The Gatorade hit Greg Knox’s back moments after Anthony Richardson took one final knee, and for a moment, a stunned, soaked Knox stopped to breathe in the scene. As he did, a few of the Gators’ seniors surrounded the interim head coach, hugging him and slapping his back.

As Florida celebrated a 24-21 win over Florida State on a sun-splashed Saturday in The Swamp, it was hard not to appreciate how Knox had held the team together, winning a huge rivalry game only days after the dismissal of head coach Dan Mullen.

It wasn’t a well-played game, or a win Gators fans will tell their grandchildren about.

But don’t tell that to these Gators players, or to the legions of fans in a sold-out Swamp who arrived early to honor a group of seniors who just lost their head coach and stayed afterward to celebrate a 3rd straight win over the hated Seminoles.

Don’t tell that to a group of seniors who desperately wanted to play a bowl game. To them, everything about that win was beautiful. When you’ve lost 9 of your past 11 games against Power 5 opposition, as Florida had entering Saturday’s contest against Florida State, you don’t care about style points.

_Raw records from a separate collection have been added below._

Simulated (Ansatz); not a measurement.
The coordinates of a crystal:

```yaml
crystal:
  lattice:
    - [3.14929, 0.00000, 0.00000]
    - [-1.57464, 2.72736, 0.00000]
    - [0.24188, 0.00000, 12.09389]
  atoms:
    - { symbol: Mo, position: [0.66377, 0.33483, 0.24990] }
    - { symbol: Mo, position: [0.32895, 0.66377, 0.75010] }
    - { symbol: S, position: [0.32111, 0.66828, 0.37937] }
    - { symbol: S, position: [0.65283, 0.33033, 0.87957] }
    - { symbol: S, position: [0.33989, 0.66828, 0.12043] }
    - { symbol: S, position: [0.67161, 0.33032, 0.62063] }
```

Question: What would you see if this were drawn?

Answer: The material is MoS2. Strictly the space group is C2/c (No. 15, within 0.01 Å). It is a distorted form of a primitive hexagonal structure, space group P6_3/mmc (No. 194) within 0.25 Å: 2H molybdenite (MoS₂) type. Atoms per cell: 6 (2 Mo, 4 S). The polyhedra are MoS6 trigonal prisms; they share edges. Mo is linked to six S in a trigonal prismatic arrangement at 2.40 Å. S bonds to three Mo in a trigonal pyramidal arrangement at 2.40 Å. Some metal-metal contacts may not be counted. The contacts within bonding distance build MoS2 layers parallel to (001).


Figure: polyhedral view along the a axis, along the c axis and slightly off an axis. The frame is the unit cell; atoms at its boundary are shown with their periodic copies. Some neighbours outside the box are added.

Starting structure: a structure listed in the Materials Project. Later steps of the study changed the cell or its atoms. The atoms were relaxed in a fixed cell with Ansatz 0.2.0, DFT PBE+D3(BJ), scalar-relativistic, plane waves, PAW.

A win is a win, and whether it sends Florida to the Duke’s Mayo Bowl or the Gasparilla Bowl or the Grinch Stole Christmas Bowl, they won’t care. The Gators are going bowling and Florida State, which thought they could steal one on the road from a bitter rival, will stay home for the winter.

Credit Knox, and Florida’s skeleton staff, which was down Mullen and 2 other assistants, for having the Gators focused and ready to play for the logo. In the end, it was effort, emotion and pride that won this football game. Nothing else.

Florida didn’t play well. In fact, most of the mistakes that plagued the Gators all season were present Saturday afternoon.

The Gators were undisciplined.

They committed 13 penalties for 107 yards, and that doesn’t include multiple offsetting personal fouls in a chippy affair that featured a scuffle before toe even met leather. Florida State might have thought dancing on Florida’s Gator head at midfield was a good way to show they were ready to reassert supremacy in the Sunshine State. The fact Florida took offense to it showed the Gators cared.

Florida was error-prone and careless with the football, too.

Florida began 4 possessions in the first 3 quarters inside Florida State territory, thanks to a tenacious effort by a Todd Grantham-less Gators defense for the second consecutive week. Florida scored a total of 3 points on those possessions, thanks in part to poor play from starting quarterback Emory Jones. The 4th-year quarterback tossed 3 interceptions in the first half, including a devastating one that spoiled a 16-play, 66-yard Gators drive at the end of the first half.

When Jones missed a wide open Jacob Copeland over the middle on 2nd-and-8 on Florida’s first possession of the second half, Knox had the courage to do what Mullen waited too long to do much of the season: he put Jones on the bench and turned the game over to Anthony Richardson.

The redshirt freshman fans clamored for much of the year wasn’t spectacular, but he was efficient enough to lead Florida to 17 points on his first 4 possessions, which helped the Gators snatch momentum in a stalemate and build a lead that ultimately proved too much for Florida State to overcome.

The play calling, handled by quarterbacks coach Garrick McGee in the absence of Mullen, was also curious.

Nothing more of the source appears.